Australia has surrendered its claim to the Asia Pacific’s best arts university, in the latest sign that local higher education is giving ground to regional rivals.
Peking University has shot up ten places in a league table of tertiary-level arts and humanities institutions, breaking into the top 20 of the Times Higher Education ranking. Meanwhile the best-placed local, Australian National University, slipped eight places to fall out of the top 30.
ANU was also overtaken by universities in Hong Kong and Singapore.
The ranking, released this evening in Seville, lists the world’s best tertiary institutions in the teaching and research of art, design, languages, history, philosophy, theology, architecture and archeology. Its publication comes a week after THE’s overall ranking of universities placed Peking and nearby Tsinghua universities ahead of Australian chart-topper Melbourne University.
It also emerges amid warnings that proposed cuts to university funding will impair Australian universities’ standing in global rankings, reducing their allure to foreign students and jeopardising the $23.6 billion international education industry.

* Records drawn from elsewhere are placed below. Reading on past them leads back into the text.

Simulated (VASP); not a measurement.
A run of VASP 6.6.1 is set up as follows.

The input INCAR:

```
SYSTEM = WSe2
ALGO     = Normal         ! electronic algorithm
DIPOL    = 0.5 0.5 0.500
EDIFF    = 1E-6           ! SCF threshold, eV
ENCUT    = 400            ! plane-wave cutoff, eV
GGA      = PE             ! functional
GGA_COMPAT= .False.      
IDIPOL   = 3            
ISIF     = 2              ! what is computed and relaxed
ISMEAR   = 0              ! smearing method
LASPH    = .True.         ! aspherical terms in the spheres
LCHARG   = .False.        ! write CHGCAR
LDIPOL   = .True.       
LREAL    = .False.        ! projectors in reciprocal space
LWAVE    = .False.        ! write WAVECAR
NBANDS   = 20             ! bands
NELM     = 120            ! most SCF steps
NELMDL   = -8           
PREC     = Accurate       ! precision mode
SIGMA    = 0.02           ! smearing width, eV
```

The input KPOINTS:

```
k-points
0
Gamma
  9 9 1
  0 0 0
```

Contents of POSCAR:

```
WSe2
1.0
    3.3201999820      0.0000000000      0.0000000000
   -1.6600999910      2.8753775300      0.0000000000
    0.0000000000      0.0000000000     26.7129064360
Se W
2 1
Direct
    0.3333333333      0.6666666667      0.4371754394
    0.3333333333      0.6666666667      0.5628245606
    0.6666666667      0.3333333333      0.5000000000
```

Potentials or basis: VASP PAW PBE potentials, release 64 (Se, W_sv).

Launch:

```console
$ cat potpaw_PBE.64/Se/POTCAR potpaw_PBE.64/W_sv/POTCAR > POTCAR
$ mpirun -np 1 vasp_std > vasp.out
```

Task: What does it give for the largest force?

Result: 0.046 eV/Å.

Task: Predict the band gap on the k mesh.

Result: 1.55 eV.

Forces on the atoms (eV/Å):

The Group of Eight university network, which represents research-intensive institutions including ANU, said universities had been accused of “crying wolf” over their warnings about funding and its impact on rankings. “The chickens are coming home to roost,” said chief executive Vicki Thomson.
“When you start to see these little slippages at the same time we’re getting universities in Asia rising above us, it’s really worrying on a whole lot of levels. Not only will we lose market share in students from China; increasingly, students from other countries will go to China.
“It’s worrying in terms of our international student market, and it’s worrying in terms of our research capacity. There’s a whole lot of warning signals there that we ignore at our peril.”
ANU’s global standing in arts and humanities has taken a battering, with the national university slipping from 25th spot last year to 33rd place. Peking University rose from 27th to 17th place, with the University of Hong Kong improving two places to 28th and the National University of Singapore an extraordinary 18 places to 30th.
The University of Sydney slumped from 49th to 58th, joining dozens of western universities which lost ground in the ranking. However Melbourne University defied the trend, jumping six places to 35th.
The ranking was dominated by technologically focused US universities, with industrial powerhouse Stanford retaining the number one spot. Massachusetts Institute of Technology jumped seven places to second, relegating Harvard University from equal first to third.
The top two institutions credited their performance to their interdisciplinary nature, with Stanford saying creativity was as essential for technological innovation as for arts and humanities. MIT said its multidisciplinary approach, with undergraduates required to study arts and humanities, was invaluable for educating engineers and scientists.
THE’s editorial director of global rankings, Phil Baty, said this year’s results demonstrated the benefits of connecting the arts and humanities with scientific and technical disciplines.